Dear IKEA,
This is hard for me to write, since we haven't been together all that long. I had admired you for so long from afar, ever since you crossed the Atlantic a few years ago from those Swedish shores. My friends told me how wonderful you were, and there you were in my host families house. My host mother was almost embarrassed at how much you were a part of their lives.
But IKEA, as quickly as we started, we are so over.
I passed you every day in Atlanta on my way to school, just before the sleep deprivation would lull me to sleep for the next 20 minutes, thinking of pleasant things like my new place in Nashville instead of the children that awaited me. I finally worked up the courage to go see you (bringing a friend along for the first time to make sure I had her approval) and that was it, I had to have you. I'd flirted with the idea of other furniture, like Target, Walmart, and things on Craigslist, but I kept coming back to you.
It was rough at the beginning, and not as easygoing as I had hoped-- that you didn't want to fit in my car should have been a sign that you didn't fit in my life. But when there's a will, there's a way, and you ended up tucked in the UHaul with other TFAers furniture to Nashville.
Perhaps I shouldn't have moved so quickly to get you into my bedroom. I unwrapped everything so quickly and excitedly and then....had no idea what to do. It was so new, different, and damn confusing. That piece is supposed to go where? That can't possibly fit! What the heck is that supposed to do??

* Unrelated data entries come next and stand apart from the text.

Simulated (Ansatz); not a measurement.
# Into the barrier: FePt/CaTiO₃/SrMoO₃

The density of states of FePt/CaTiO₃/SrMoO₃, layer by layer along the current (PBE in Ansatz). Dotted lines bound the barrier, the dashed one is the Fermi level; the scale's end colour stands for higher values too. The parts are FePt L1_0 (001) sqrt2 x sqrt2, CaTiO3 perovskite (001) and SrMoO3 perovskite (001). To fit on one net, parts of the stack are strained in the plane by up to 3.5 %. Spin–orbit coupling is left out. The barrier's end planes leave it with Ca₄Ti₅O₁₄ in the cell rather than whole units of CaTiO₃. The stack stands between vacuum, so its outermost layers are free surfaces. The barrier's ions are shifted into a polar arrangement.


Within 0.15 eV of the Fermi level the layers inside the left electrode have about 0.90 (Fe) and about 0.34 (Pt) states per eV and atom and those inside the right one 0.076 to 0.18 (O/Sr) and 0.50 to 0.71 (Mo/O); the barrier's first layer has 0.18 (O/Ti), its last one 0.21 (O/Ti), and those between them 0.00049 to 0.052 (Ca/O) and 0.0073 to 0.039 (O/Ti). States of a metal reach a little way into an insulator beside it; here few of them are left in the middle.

But finally, after 8 hours, punctuated with different periods of separation, it felt right. Well, almost. I'd misjudged one piece of you and unlike what they say, you can't always go back. I tried to change you, making holes where I needed them to be and ignoring the others that just didn't seem as important. Now I know I can never fill those holes.
So, IKEA, we're done. You look smooth and classic on the outside, but in the end, you're really just cheap. And for me, that's not enough. I can't spend anymore time on you, trying to make it work, all the while wanting to throw my screwdriver at your linguistically ambiguous directions. I confess as well -- I went and got some Target furniture when I couldn't deal with you anymore during one of our separations. That bookcase in the corner? We fit together in 20 minutes.
This is a little awkward now, since we're living together and all, but I promise I won't kick you out. Now that you're moved in, I guess you might as well stay.